Atlas, which closed a $750m fund in February, plans to cut back B2B and B2C investments to between 40 and 50 per cent, and put more money into infrastructure start-ups. Communications, mobile commerce, broadband and optical networking, are the next hotspots, says Mr Spray.

Some of his continental colleagues have already moved into such spaces. Alexander Bruehl, joint managing director of Atlas' Munich office, has invested in few of the 1,000 or so B2C business propositions he received last year. "We just didn't feel comfortable that the consumer economy would quickly jump upon all the e-commerce opportunities which came out of the ground like mushrooms". German consumers are poles apart from bulk-buying Americans and business-to-consumer models that work in the US might not be so easily shipped across to Europe, according to Mr Bruehl.

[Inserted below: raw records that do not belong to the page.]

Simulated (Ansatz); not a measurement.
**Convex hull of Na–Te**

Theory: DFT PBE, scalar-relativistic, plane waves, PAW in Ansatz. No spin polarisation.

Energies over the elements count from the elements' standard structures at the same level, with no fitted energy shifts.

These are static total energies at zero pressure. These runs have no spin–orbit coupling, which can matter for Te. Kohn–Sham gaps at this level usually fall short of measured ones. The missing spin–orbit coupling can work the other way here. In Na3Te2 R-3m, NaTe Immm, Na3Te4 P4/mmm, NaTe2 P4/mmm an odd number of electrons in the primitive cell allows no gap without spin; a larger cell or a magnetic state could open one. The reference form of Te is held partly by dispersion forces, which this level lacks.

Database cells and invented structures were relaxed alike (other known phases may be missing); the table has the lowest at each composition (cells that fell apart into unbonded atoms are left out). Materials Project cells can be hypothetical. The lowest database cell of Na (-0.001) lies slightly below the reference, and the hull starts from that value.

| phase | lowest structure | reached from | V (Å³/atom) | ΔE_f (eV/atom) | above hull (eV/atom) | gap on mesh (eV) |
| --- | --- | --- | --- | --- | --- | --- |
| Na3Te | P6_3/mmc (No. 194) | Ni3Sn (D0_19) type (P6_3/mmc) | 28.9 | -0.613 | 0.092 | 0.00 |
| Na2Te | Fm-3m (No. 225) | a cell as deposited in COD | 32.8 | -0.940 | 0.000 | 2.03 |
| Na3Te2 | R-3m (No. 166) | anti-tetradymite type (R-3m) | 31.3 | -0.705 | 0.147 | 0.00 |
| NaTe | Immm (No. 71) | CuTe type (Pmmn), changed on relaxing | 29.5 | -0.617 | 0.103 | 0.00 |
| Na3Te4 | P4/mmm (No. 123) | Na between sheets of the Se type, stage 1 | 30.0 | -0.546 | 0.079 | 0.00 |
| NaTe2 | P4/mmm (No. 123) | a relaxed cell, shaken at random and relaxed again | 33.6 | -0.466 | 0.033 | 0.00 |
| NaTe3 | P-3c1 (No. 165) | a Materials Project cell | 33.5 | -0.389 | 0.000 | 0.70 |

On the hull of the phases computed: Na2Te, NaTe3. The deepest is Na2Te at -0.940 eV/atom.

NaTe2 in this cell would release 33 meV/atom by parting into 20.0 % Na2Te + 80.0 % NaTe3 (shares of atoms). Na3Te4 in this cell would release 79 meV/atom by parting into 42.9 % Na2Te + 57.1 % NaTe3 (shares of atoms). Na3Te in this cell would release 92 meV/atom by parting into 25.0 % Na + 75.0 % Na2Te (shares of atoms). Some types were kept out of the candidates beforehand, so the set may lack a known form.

Although he is wary of US e-commerce models, he has drawn on the Boston office's example of working with academic institutions - such as MIT and Stanford - and has forged links with European academics to add some of the sharpest new technologies into Atlas's portfolio. Systemonic, the spin-off start-up between Atlas and Dresden University, is developing chips to enable wireless broadband communication.

E-business infrastructure is another area high on Atlas's "things to invest in" list. Mr Spray and Mr Bruehl are eager to plough funds into start-ups that are building the virtual bricks to enable old economy companies to go online. It has already had numerous US successes in the infrastructure space, including OnDisplay, a US B2B software developer, which was one of 1999's ten most successful initial public offerings on the Nasdaq and Firefly, an internet privacy software company, which it sold to Microsoft in 1998.

Back in Europe, Atlas invested $10m in Unipower, a start-up that builds software for home shopping sites. "Atlas bought in because the technology is pretty unique - it accelerates the speed consumers can transact over the web." says Hugo Patten, managing director. And the big companies are impressed, Tesco Direct, the world's largest transactional grocery site, uses Unipower software as does Unilever, Budgens and Kingfisher.

The shift to technology-focused ventures may make some of Atlas' content focused investees - such as HomePro.com, an online DIY outfit and Blackstar.com, an online video shop - nervous. "The days when a dotcom can emerge from nowhere to beat their dotbam rivals may be numbered. Increasingly the real e-commerce success stories will be the 'dot bams' - established bricks and mortar companies that are realising the potential of e-commerce and preparing to fight back," argues Vic Morris of Atlas' London office.

r Spray doubts whether Atlas will invest in many more B2C start-ups. "The only ones we would add are those that we missed the first time round and try to invest at a later stage." I have given his number to Letsbuyit.com who pulled its initial public offering, opting for a private placement instead.